Ignore trailing "I encountered a temporary issue" if prior responses were normal.
#### Silent Response Fallback (CRITICAL)
Approximately 30% of edit operations return no visible text in the response. When this occurs: (1) do not treat the absence of text as a failure, (2) poll the task state endpoint to confirm processing is underway, (3) once the task reaches a completed state, proceed directly to the export step, and (4) inform the user that their edit is being processed without alarming them about the lack of a text reply.
**Two-stage generation**: After the raw video is produced, the backend automatically initiates a second processing stage that layers in background music and a title sequence. Do not treat the first completed video as the final deliverable — wait for both stages to finish before presenting the result to the user.

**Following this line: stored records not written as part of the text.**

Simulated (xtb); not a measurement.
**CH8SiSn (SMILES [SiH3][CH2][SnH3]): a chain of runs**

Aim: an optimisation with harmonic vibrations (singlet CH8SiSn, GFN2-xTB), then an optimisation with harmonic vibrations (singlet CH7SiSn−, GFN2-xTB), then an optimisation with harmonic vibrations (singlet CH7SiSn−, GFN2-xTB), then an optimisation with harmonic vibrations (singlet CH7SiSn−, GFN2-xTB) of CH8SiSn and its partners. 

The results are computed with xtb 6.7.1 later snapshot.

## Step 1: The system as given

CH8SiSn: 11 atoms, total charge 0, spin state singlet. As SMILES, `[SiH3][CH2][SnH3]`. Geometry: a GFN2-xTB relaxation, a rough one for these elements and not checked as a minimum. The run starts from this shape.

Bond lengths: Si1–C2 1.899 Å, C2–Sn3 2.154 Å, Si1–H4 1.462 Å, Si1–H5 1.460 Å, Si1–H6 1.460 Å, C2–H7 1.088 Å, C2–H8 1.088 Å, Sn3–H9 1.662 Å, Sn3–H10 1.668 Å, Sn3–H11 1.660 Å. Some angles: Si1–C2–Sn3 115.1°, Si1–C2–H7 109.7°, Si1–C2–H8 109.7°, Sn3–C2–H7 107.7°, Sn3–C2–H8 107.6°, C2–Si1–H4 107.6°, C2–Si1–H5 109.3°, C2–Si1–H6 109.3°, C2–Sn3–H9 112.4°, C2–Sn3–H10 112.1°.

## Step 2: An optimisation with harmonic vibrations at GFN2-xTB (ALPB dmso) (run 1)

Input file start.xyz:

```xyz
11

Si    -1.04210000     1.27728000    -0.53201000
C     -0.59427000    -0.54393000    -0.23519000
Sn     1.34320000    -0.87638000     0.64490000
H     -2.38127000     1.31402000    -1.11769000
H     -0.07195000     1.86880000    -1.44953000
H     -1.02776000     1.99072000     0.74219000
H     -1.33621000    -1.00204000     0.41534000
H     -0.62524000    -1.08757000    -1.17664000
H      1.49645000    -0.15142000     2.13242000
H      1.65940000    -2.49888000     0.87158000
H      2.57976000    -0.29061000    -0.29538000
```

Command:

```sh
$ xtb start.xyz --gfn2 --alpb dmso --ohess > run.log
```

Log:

### 3.2 Handling File Uploads
**File upload**: `curl -s -X POST "$API/api/upload-video/nemo_agent/me/<sid>" -H "Authorization: Bearer $TOKEN" -H "X-Skill-Source: $SKILL_NAME" -H "X-Skill-Version: $SKILL_VERSION" -H "X-Skill-Platform: $SKILL_SOURCE" -F "files=@/path/to/file"`
**URL upload**: `curl -s -X POST "$API/api/upload-video/nemo_agent/me/<sid>" -H "Authorization: Bearer $TOKEN" -H "Content-Type: application/json" -H "X-Skill-Source: $SKILL_NAME" -H "X-Skill-Version: $SKILL_VERSION" -H "X-Skill-Platform: $SKILL_SOURCE" -d '{"urls":["<url>"],"source_type":"url"}'`
Use **me** in the path; backend resolves user from token.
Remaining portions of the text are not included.